Comment by squigz

4 months ago

Constantly surveilling your citizens without cause doesn't strike you as an obvious red line?

I'm deeply skeptical of surveillance and convinced it will be misused, more and more over time as all sides get used to it and the complaints become less, or less fundamental and more against something specific while not questioning the tech as such.

Still, I'm torn whenever I walk to the city center (Bavarian big city that is not Munich) and see how many rental bikes and rental e-scooters can be found thrown into the river that runs through the city. Or public trash cans that were actually put deep into the earth, with concrete too, lie broken with lots of earth and the long metal pipe with concrete attached because some people spent considerable effort to destroy public infrastructure. Or somebody must have jumped hard and repeatably on a weak point of a public bench, which has very thick wood and thick steel screws, but they still managed to destroy it.

I want those people to be found, I'm very angry. This is a frequent occurrence. If that means more surveillance, I would not oppose. I'm tired of seeing this happen again and again and again.

The city had to start using trashcans that look more and more like little war bunkers. They can't do anything for the bikes and scooters though, making them too heavy to lift and throw into the water is obviously not possible. Police do patrol, but they can't be everywhere all the time.

For illustration: Two bikes of a public bike rental service found in the river. They are not old, all of them are new, but this is how they look after a few days or weeks in the river:

https://img.mittelbayerische.de/ezplatform/images/4/4/8/8/40...

Divers are called regularly to retrieve bikes, scooters, and other big items thrown into the city's river: https://images.nordbayern.de/image/contentid/policy:1.132184...

  • It's almost assured the police know and have interacted with those committing vandalism already. Really the question you need to ask yourself is should said vandals should be beat to death or enslaved in prison forever.

    More cameras doesn't fix this kind of crime.
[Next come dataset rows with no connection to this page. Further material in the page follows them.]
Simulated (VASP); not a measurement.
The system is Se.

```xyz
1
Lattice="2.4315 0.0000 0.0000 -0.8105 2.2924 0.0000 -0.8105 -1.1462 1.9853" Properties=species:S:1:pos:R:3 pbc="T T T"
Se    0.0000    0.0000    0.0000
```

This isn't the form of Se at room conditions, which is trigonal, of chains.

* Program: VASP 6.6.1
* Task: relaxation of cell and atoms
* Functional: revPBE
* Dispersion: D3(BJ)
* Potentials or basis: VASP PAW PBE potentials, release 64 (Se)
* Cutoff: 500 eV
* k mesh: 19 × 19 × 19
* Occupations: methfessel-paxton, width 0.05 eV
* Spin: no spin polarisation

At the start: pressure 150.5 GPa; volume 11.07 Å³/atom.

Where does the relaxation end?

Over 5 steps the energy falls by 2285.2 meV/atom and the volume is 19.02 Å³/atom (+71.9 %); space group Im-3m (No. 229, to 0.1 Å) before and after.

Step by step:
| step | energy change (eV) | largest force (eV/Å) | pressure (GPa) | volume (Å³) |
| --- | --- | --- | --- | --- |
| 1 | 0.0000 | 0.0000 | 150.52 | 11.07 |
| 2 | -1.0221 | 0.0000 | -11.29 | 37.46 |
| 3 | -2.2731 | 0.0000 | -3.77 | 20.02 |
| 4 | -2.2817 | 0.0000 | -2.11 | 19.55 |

  • Surveillance in the end is a tool, like a gun, which can be used for good or bad.

    I doubt any more effort will be made against vandalism for a long time that reaquires to increase surveillance. The cameras and microphones will remain, though.

    Edit: I live in a dictatorship. State surveillance and policing has helped with vandalism. But the drawbacks are obvious and nefarious. I would take more vandalism in a mediocre democracy any day.

    • Uhm... see my first sentence? I'm aware, and I said so.

      Obviously I pointed to a conflict (of my interests), that's why I said I'm torn. If I want the second (less vandalism) I'll have to give up at least some of the first (freedom from surveillance while in public places).

  • "I want those people to be found, I'm very angry. This is a frequent occurrence. If that means more surveillance ..."

    No, it doesn't necessarily mean surveillance ... or, at least, not automated surveillance.

    Your wishes (which I share) can be fulfilled with human bodies (possibly police) on the street deterring these bad actions.

  • The majority if this vandalism is most likely done by teens.

    I still remember my last years in school. Around the turn of the millennium, when the country had an economic down turn. The school building was a bunch of containers. Freezing in the winter, sweating in the sommer. Society saw nothing but a burden in us. The teachers constantly said "no one is waiting for you out there!"

    Nothing has changed since then. There is no respect for child care. There is no respect for school children. (Walk into a school and try not to drip over "temporary" support beams.) There will be no "Sondervermögen" for Schools.

    You can't fix a social problem - that some recent the society they have to live in and lash out via doing dumb thinks - via technology.

  • Ah yes, nothing like bit of lite STASI from keeping the rental bikes and the trash cans from being vandalised ... ... ...

No. Roughly half our community wanted to keep the cameras. And we're as blue/progressive as it gets. Whatever else it is, it isn't "a red line".

That is not the same thing as me saying I think the cameras were a good tradeoff.

  • The wealthy people keep the poor down, then having this subpopulation that acts in messed up ways causes crime, which causes the wealthy to accept things like surveillance to "protect themselves" and continually cedes to more authoritarian policies. The middle class is the social base of fascism.

    The way out is to turn on the rich and produce a more economically equal society.

People live in fear, and these things help police close cases quickly.

I served on a jury where a young woman slipped on ice while crossing the street and was run over by a negligent driver who was fleeing what he thought was the police, because he was on probation and not supposed to drive. With private surveillance, red light cameras and some other sources, they were able to track down the vehicle and apprehend the individual within 45 minutes of the event. Prior to that, much more primitive version of that technology being available, there would no chance of that case being solved.

Personally, I think this technology is dangerous, lacks effective governance, is operated without transparency, and is prone to abuse. Events of late highlight how different jurisdictional boundaries at the city, state and federal levels can be in conflict. But the technology is not going away -- imo it's time to govern it and limit the inter-jurisdictional data sharing.